73

I bought this tea fresh in 2018 along with a 2010 version to compare it to. But as often happens with ambitious tea experiments, this one fell by the wayside. However, I thought I’d better do it while I can still use Steepster, so I unearthed these teas and am ready to drink a lot of caffeine.

I steeped 6 g of leaf in a 120 ml teapot at 195F for 7, 10, 12, 15, 18, 20, 25, 30, 40, 50, 60, 90, 120, and 240 seconds.
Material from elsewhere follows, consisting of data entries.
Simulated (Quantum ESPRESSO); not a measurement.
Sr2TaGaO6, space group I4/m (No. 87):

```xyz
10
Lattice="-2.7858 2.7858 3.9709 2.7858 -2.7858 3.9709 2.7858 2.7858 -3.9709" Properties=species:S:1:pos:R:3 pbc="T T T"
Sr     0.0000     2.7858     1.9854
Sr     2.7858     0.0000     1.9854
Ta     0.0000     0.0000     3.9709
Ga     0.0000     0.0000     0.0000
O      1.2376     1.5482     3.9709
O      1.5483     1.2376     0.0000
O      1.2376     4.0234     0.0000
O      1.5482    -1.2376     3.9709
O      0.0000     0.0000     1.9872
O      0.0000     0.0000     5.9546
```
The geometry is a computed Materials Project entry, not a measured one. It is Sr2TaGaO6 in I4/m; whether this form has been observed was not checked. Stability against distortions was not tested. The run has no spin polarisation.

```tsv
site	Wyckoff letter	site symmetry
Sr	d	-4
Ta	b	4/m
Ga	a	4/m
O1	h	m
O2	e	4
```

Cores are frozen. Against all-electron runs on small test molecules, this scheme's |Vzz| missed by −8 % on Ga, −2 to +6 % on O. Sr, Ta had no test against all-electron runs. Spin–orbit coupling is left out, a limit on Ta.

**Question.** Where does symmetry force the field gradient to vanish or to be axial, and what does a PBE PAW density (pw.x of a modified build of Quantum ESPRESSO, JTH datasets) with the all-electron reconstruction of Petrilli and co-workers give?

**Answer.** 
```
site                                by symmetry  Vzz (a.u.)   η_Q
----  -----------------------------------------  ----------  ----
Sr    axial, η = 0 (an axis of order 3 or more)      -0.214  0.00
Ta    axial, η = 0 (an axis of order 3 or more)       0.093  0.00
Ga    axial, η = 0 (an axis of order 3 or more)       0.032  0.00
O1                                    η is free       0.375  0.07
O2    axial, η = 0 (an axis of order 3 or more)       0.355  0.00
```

The dry aroma is of honey, roast, orchid, and faint fruit. The first steep has notes of honey, roast, hops, grain, and orchid. It’s drying in the mouth, with a beautiful honey scent at the bottom of the cup. The second steep has stronger honey and roast notes, with faint lychee, wood, and what I would call green plant stems. The third and fourth steeps have honey, roast, hops, grain, and char in the foreground, with a lingering aftertaste of guava, lychee, roast, orchids, and honey.

To try and coax the complex flavours in the aftertaste into the actual tea, I lowered the temperature to 190F for the next couple steeps. This seems to have been a mistake, since though the roast is less pronounced, there’s more greenness and the honey/fruit is still not coming through. In the seventh steep, the honey and roast let some orchid, violet, grass, cream, and other florals make a faint appearance. The end of the session features roast, wood, tannins, and minerals.

Perhaps due to its age, this tea never really fulfilled the fruity and floral promise of its aroma and aftertaste. It’s quite heavily roasted, and the roast dominated the tasting experience for me. Other reviewers, who presumably had the tea when it was fresher, didn’t have the same impression, so maybe this is a consequence of two years in storage.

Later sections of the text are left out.